With the option turned on and only the apps folder selected...

1) If I copy an app such as the chess game to a location outside of /applications, it runs, even if it is renamed, even from the external location

2) Disk images are not mountable with this option selected, which makes it a little too much to bear in the name of security.

I'd like to see Apple work on the way this option operates somewhat more carefully...

nagromme
Nov 7, 2006, 05:31 PM
Maybe it generates a list of allowed apps at login? Seems like a silly kludge, but I wonder if you moved Chess, then logged out and back in, would it then prevent you from launching it?

In any case, a limit like this only for ALL of us--not aimed at kids--would be great.

mkrishnan
Nov 7, 2006, 05:36 PM
Maybe it generates a list of allowed apps at login? Seems like a silly kludge, but I wonder if you moved Chess, then logged out and back in, would it then prevent you from launching it?

In any case, a limit like this only for ALL of us--not aimed at kids--would be great.

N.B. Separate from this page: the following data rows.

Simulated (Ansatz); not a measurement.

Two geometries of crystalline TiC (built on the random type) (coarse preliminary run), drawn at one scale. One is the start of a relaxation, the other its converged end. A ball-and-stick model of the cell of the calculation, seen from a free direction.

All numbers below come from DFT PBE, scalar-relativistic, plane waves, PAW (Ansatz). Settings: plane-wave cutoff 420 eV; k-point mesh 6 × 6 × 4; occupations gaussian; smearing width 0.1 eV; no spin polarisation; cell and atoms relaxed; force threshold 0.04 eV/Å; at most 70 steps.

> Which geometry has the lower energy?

No, I tried that, and I don't think it had any impact. It's possible it's judging Chess against something other than the name of the .app container, like the executable inside the contents or the size or something. Or it's possible that there's no way to distinguish ~/applications from /applications (I should test that), which would be ludicrous. But the fact that disk images cannot be mounted if you do this makes it useless.

On the other hand, I have to say that I recently really restricted my standard account. It's already a managed user ... even though I'm not a kid. But the only reason I did it was to exploit the fact that you can freeze the dock for non-managed users... I wanted something like the "lock the toolbar" in Windows, so that I didn't accidentally drag things off the dock, etc.